But in September something happened. Team Covenant found its soul. Team Covenant found the second love of its life: Monsterpocalypse. It was love at first sight. I opened a starter and was fortunate enough to pull Sky Sentinel!

None of us had ever really been into miniatures games (except the original Mage Knight). This is all we were talking about and all we were doing with our free time. Everything seemed to be so right again.

We wrote blogs because we had to get the words out of our brain. We recorded podcasts because we were talking about Monsterpocalypse all the time. We went to convention after convention, did interviews, shot videos, played in tournaments, and wrote reports…because we were brimming with excitement.

This is when the Team Covenant website evolved. If we were so excited about a game that we wanted to posts blogs, updates, videos, and podcasts about it, why not let everyone who was commenting on our blogs write their own and share their excitement more fully?

For a while, the world was right…

In May of 2010, we hosted MonCon 2010. We had thirty-six players show up to Tulsa, Oklahoma to play Monsterpocalypse and visit with Will Schick and DC, the main names behind the game. That summer, Big in Japan released. That GenCon, we found out that Dreamworks acquired the rights to make a Monsterpocalpyse Movie and that the Voltron Box Set would release that year. Could things possibly be going better for Monsterpocalypse?

That October Will Shick made a post on the Monsterpocalypse website called ‘The Future of Monsterpocalypse’. The post included sculpt and sketch previews from Series 6. Man, could the excitement be any higher?

They also announced around this time the impending release of a Two-Player Starter, which was a major boon to getting new players into this game. The Two-Player Starter was released and we had a major inflow of new players to the site.

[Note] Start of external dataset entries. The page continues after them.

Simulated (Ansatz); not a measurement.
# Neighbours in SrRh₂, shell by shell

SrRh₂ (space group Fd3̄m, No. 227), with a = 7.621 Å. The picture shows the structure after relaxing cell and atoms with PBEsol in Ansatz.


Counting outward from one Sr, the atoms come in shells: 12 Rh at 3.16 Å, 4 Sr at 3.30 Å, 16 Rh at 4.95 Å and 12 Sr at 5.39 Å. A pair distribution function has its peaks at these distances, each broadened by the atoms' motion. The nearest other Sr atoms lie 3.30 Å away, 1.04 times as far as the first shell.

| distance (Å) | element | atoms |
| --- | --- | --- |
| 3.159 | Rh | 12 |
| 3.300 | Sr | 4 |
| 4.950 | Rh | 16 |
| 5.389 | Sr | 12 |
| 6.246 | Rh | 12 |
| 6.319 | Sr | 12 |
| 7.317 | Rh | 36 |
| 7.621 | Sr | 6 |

In the spring of 2011, they announced that the game would be going non-collectible and that DMZ was coming. Some were concerned that this would adversely affect Team Covenant (as we sold Monsterpocalypse singles), but the exact opposite actually happened. Due to the game going non-collectible, there was a massive influx of new players who were willing and ready to jump into this wonderful game.

At MonCon 2011, Privateer allowed us to show a convention exclusive video of Will Shick and DC unveiling the six new Quantum forms that would be being released at GenCon 2011 as prize support. After the video ended the crowd at MonCon 2011 went ballistic. Soon after, we revealed the very first Covenant Map and at the opening ceremony introduced the Team Covenant World Championship Belt.

Again, the world felt right… but it wasn’t.

Love and Silence

Privateer had already started to be relatively quiet about Monsterpocalypse once the Dreamworks deal was announced. While they were releasing less and talking about it less, we thought this was just the result of its shift into a non-collectible game with less-aggressive releases. At GenCon 2011, while nothing major was being released (except the Quantums as prize support) we interviewed several Privateer Press staffers about the game and everything seemed fine.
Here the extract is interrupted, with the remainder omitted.